THE MAHARISHI GIGGLED

“It’s just old Luke and Luke’s waiting on the judgment day.”

Were people watching the creation of the steam engine and thinking, you know, if these things take off that’ll leave us with a lot more time to spend with our horses?

Because if so, that was dumb.

Likewise, those who accept on faith that society will become more rational because we are building gargantuan-tentacled machines spanning the planet along with super tiny ones to insert into our bodies, all of which we can then outsource our remembering, our calculating, and our decision-making to, are deluding themselves about the grand, glorious and frightening future which is pulling us along.

We are outsourcing the rational and this will lead us to seek out grander truths — and God.

We are building tech that envelops our life, ensnares our direction, and we will rebel — and seek God.

As we develop god-like powers, we will seek God’s guidance in how and when and why to use these new powers.

But you, personally, will seek out God because of Facebook. And Twitter. And Snap. And Reddit. And all of social media.

Because you want to believe, you crave to believe, you need to believe.

But our tools refuse this.

Anyone does something wondrous, you are alerted to the tweet that betrays their holiness.

Anything you assert is unique, the algorithms reveal this to be false.
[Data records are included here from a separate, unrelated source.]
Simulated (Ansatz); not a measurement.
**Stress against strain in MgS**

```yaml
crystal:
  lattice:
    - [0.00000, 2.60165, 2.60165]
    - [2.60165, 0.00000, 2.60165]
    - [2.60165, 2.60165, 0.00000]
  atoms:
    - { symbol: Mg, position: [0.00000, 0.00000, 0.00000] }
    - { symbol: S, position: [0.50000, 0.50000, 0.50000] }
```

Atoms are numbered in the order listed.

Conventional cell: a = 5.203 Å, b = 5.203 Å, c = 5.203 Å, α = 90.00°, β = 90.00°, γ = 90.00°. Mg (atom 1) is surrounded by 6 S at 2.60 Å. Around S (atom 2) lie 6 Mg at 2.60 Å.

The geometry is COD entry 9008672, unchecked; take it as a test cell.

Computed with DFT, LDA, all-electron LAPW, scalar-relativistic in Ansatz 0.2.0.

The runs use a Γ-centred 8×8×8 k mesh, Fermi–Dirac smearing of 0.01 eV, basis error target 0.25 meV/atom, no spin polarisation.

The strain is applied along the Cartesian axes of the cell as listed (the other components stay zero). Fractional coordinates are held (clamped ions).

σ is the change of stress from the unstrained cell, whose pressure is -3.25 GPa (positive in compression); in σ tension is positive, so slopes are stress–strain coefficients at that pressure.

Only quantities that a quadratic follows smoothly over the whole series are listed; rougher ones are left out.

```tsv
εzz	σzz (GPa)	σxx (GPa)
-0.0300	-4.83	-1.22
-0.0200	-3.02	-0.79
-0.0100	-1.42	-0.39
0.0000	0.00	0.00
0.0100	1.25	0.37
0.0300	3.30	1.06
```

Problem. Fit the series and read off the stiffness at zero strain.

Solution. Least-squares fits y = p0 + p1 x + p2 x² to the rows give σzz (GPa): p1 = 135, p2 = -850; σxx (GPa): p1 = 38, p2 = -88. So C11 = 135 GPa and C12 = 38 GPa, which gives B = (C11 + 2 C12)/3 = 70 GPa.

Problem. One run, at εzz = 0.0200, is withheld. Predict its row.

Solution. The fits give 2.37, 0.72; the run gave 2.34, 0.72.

Mortals, no matter how well equipped or ensnared with the very best technologies, will always falter along the path.

Falter even in a world of possessive super-powers.

We will respond to the demands of our machines by leaping into the emotional, embracing the irrational, and searching for unanswerable truths.

The Maharishi giggled.

Human.

It’s not enough.

We seek also to stand apart and above our machines.

This is hard.

The most popular course at Yale is on being happy.

Because we are failing at even this most human of blessings.

This is an odd crease in time. The machine is here to take care of all the rational bits yet we, caught between two worlds, each capable of eradicating the other, find ourselves hesitant  to embrace the non-rational. Meanwhile, drug companies are flooding the streets and our gullets with (legal) killers of pain and habit-forming deadeners of emotion.

When I was young, the cool kids would say kill your television!

Because staring into a screen meant you were not using your hands or your body or interacting with flesh-and-blood persons, or the ground, or the stars, nor your heart nor your spirit. But now, screens are everywhere, no matter where we are, no matter where we go, no matter who we are with, no matter what our needs, no escape.

But there’s always a way to the other side.

Be physical, be outside, seek out goodness, practice, commit, love others, make not everything so serious. Also, ask your dad for help with something.